Selling your business is similar to selling your home. In the same way that you repaint the house and tidy the gardens to get ready for sale, your business needs a solid spruce up too.
Regardless of whether your business is large or small, strong preparation is a must. It may take two to three years of planning in order to realise the largest possible value of your business and, as a starting point, it’s absolutely crucial to make sure all your financials are up-to-date. This means current, robust financial statements that will withstand scrutiny and review, and accurately reflect the performance of the business.
Who would buy?
Next, it’s strategic thinking stage. Consider who might be a potential purchaser, how you will go to market, how potential buyers will hear about your business, and how they will engage.

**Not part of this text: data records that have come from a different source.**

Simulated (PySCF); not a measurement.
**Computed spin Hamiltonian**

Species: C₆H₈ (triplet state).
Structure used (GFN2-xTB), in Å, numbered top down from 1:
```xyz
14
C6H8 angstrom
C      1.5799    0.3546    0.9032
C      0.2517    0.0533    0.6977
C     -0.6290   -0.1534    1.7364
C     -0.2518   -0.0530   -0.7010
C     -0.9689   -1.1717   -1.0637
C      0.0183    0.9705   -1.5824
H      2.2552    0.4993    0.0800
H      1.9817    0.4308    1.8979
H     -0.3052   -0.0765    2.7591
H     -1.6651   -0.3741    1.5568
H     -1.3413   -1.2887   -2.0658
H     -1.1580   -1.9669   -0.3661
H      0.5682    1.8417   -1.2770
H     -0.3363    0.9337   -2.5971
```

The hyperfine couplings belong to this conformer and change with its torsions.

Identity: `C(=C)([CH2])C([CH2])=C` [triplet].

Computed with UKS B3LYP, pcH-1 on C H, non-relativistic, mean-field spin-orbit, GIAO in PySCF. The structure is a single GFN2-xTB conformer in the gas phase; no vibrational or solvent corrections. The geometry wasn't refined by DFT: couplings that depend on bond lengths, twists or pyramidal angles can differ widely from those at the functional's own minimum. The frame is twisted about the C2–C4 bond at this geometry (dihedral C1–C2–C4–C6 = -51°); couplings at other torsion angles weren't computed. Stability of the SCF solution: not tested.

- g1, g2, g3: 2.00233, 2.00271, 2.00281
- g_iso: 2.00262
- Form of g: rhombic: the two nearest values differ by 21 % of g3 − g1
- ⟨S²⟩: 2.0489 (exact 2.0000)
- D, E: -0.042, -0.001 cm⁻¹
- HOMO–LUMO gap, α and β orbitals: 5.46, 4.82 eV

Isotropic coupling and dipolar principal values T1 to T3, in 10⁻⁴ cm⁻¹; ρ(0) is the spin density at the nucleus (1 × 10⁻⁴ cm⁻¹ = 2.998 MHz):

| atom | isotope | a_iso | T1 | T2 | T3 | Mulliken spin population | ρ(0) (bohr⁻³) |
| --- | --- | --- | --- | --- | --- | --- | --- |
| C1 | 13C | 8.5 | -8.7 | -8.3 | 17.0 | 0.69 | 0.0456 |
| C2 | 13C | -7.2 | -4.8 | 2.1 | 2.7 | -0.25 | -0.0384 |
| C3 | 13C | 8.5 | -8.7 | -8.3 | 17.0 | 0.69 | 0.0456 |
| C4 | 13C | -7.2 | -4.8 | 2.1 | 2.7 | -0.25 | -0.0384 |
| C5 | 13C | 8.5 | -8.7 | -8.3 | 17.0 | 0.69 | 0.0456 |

Also, will you utilise professional support, such as your accounting and legal firms, and will you also use a business broker or other referee? It is critical to do this analysis in order to present your business in the best way possible.
Identify the value drivers for a successful purchase.
Any business owner looking to sell needs to be able to answer two questions:
- What is it that buyers will value?
- How will they look at value?
While valuations are generally complex, a layman’s rule-of-thumb is to take the last year’s profit, and multiply that by the relevant industry multiple.
It’s critical to understand how a business in your industry is valued, as well as the key value drivers within the business.
The key drivers of any business are its profitability, the cash flow and the risks of the industry and the market in which it operates. While it can be difficult to assess market risks, doing so improves the perceived value of your business.
You can conduct a form of internal SWOT analysis to review the internal risks and uncertainties by asking yourself:
- What are the key risks?
- What can I address and mitigate?
- What am I dependent on? I.e. one or two key customers, particular members of staff, key suppliers?
- Are key staff locked-in with contracts and appropriate incentives? Will they come across to the new business?
- What is the dependence on you as the owner?
Reducing dependency on you – the owner!
This can be difficult, however there are strategies you can put in place to address this issue. Try implementing the following steps:
- Ensure you put key people in place around you as soon as possible.
- Document the process and systems within the business, from marketing and sales through to operations, customer experience and finance.
- Develop a management succession plan that ensures other people in the place know how to manage the business without you.
Look for your strategic value. Make the invisible visible!
By now you’ll understand that determining financial value is about looking at the profitability of your business, and applying a multiple to it to determine the valuation and sale price.
Strategic value, however, is that blue-sky value – something beyond the initial or standard financial value. For example, a buyer might want your business because you have a particular product or process they could release to their existing customer base. Alternatively, you might have a customer base that a buyer wants to have access to. This kind of value is generally not on your balance sheet.
Positioning and selling the sale is key to making the invisible visible. You would present this business with, “here are our assets, but look at all of these (soft or hard) assets we have, and what they mean to you and the financial growth of the business in the future.”
Understanding where the strategic value is in your business is the key to achieving a higher value sale.
Restructuring for best personal outcomes
To sell your business you also need to know whether you should restructure the business to reduce risk around the existing structure, or to minimise tax?
Next, if you are going to do that, it must happen long before you sell your business…
Be prepared for your sale – seller’s due diligence.
Any buyer will do detailed due diligence so, in preparation, it can be a great idea to do your own in return. In this process, consider what you would want to see detailed if you were a buyer looking at the business. What are the items and documents you or anyone else would expect to review? Then, be sure to prepare.
Next steps.
When you do this thinking, strategy and the work required, you are far more likely to have a successful sale. As Jim Collins says in his book, Good to Great, “we must begin with the end in mind!”